Tuesday, 27 August 2013

Synchronization algorithm for exchanging data in the “Client – Server” model via REST API

Many mobile applications require to sync data with a server if they operate in the client – server model to exchange data with the central repository.

If the server serves up resources through a REST API, then all sync logic can be handled on the client side.
The sync logic is able to handle bi-directional sync between central server and multiple clients where only incremental changes apply on both sides with some conflict detection.

Each table (both server and client) participating in the sync process should include two additional fields: “Ts” as Number, “Deleted” as Boolean.

The Ts field is maintained by the server side. For example SQL Server automatically generates a unique incremental value on each insert or update. The Ts field is used to determine whether one record in the table was modified more recently than another so to download only the incremental changes. Also it will help to identify the new records created on the client as they will have no Ts value.
Please note: Ts in this algorithm is not an instant in time, typically expressed as a date and time of day. Rather, the Ts should be considered as an Update Sequence Number e.g. the number of data element that identifies the order in which the element was last modified. The Ts within a table start at “1” and then increase monotonically every time a record is created, modified, or deleted.

The Deleted field is used to mark records for deletion so the clients would remove such records from local repositories, whereas clients with initial sync would simply skip them during download.
Additionally the client data storage should include the “Dirty” field as Boolean.
The Dirty field designates the records changed locally. Once those records sent successfully to the server the Dirty flag reset.

The sync process will be initiated by the client either manually (pressing some Sync button) or periodically or by combination of push notifications about server changes and client change triggers.
The sync process first download the server changes then upload the client changes.
The sync procedure will process the table changes sequentially and in correct order (where parent child relationship exist) to avoid referential integrity conflicts.

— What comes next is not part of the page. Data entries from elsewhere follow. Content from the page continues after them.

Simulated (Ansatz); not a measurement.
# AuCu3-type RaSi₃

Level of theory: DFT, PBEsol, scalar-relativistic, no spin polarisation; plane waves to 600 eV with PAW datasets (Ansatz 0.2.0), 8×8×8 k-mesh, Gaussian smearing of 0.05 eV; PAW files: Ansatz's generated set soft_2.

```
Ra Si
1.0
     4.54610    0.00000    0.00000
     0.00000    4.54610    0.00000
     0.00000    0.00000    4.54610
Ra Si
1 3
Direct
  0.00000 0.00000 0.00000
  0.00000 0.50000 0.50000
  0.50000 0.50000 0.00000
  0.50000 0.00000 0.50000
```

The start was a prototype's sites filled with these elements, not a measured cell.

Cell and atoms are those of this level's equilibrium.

Below is the sync algorithm:
  1. Initialize the list of tables required to sync
  2. /******* Download server changes **********/
    For each sync table:
  3. Get the latest Ts, e.g. using sqlite “select ifnull(ts, 0) from Table order by ts desc limit 1”
  4. Call the relevant RESTful service method to get server changes as collection for the table based on the provided latest timestamp (Ts)
  5. /* Insert or update the received changes into local storage */
  6. Iterate through each record in the server changes collection
    • Check if the server record with the same id already exists in the local storage
      • If so then check if the existing local record is dirty
        • If so then call some conflict resolution function
        • Reset dirty flag
      • Else replace the local record with the server record and reset the dirty flag
    • If the local storage doesn’t have the server record, then create it
    /******* Upload client changes **********/
    For each sync table:
  7. Get the list of local storage changes for inserts on the server
  8. Iterate through each record in the local changes for inserts
    • Insert the record on the server (using POST)
    • Get the Ts for the inserted record from the response
    • Update the record in the local storage with new Ts
    • Reset the dirty flag
  9. Get the list of local storage changes for updates on the server
  10. Iterate through each record in the local changes for updates
    • Update the record on the server (using PUT)
    • Get the updated Ts for the updated record from the response
    • Update the record in the local storage with new Ts
    • Reset the dirty flag
    /******* Post sync operation ************/
    For each sync table:
  11. Delete records where Deleted=true and Dirty=false

For the conflict resolution the easiest way is to update the records with the server version (server always wins) and at the end of sync show the conflict log.